En Pratique : de quoi sont faits les physiciens d’exception ?
Par : Harriet Jarlett
Dans la 2e partie de notre série En pratique, les expérimentateurs du CERN nous parlent des qualités d’un bon physicien
CERN’s main restaurant, imaginatively named Restaurant 1, is a vital part of the life of any physicist on the campus. At any moment — weekends and nights included — you’ll find groups of young, enthusiastic students chattering animatedly about their work, or individuals hunched over laptops, clutching coffee and wearing huge headphones.
Sat on the end of one of these high, long tables discussing what makes a successful physicist, Dr Anne-Marie Magnan giggles: “For a while I was interested in philosophy but I think it was just because I had a crush on the teacher… I quickly went back to physics!”
“Opportunities came up, I was interested so I applied and got them. For me, it was physics from early on.” She explains that being able to change direction, and be open to what life throws at you is, she believes, key to being a good experimental physicist.
“Sometimes the best physicist is one that’s able to take us in a new direction, to see a new way where you might be more successful,” she continues.
Magnan now works for CERN’s CMS experiment and supervises several of the collaboration’s budding young scientists. “The absolute best physicists I’ve ever seen are people who are very good at building on what they know by seeing a way to change it slightly and finding a new path,” she explains.

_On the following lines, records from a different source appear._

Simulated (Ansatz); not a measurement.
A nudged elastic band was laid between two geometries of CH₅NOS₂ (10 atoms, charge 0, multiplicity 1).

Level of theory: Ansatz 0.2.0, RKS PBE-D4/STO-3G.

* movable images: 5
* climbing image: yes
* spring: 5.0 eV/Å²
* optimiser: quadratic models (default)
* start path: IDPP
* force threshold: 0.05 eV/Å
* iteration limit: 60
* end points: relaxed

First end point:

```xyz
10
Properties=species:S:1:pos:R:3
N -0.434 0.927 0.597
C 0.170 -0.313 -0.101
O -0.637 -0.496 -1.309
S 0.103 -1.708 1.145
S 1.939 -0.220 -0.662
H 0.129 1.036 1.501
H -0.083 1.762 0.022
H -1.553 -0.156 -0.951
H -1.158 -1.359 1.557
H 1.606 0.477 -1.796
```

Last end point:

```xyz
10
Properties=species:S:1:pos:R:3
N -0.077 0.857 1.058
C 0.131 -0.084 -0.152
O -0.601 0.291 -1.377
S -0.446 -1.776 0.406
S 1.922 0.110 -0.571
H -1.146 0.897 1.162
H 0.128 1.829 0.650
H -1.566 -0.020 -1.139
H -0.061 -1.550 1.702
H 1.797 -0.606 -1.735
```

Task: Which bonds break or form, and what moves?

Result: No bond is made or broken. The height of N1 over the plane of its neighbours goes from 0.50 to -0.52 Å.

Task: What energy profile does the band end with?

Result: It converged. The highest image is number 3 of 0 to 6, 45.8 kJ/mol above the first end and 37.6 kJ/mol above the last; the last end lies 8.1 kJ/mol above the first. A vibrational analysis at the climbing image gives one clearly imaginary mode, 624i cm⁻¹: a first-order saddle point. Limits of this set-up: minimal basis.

These qualities don’t just help a physicist to do the most interesting science, they’re also vital for building a career in the field. In a subject where new theories are constantly being formed and new facilities and experiments are being built around the world, being open to moving country for your work, or to letting go of a theory you’ve been working on for many years, is vital to staying relevant and becoming successful.
Magnan’s own route sounds surprisingly simple, she was good at physics in school, was inspired by her teachers, aimed to go to a physics school in Grenoble, heard of a PhD being offered in particle physics, applied, and has been at CERN since 2009. But this simple path is all down to her enthusiasm for the subject and openness to pursue anything within the field – passion that’s desperately needed when she works overnight as a shift leader, making sure the detector is running properly.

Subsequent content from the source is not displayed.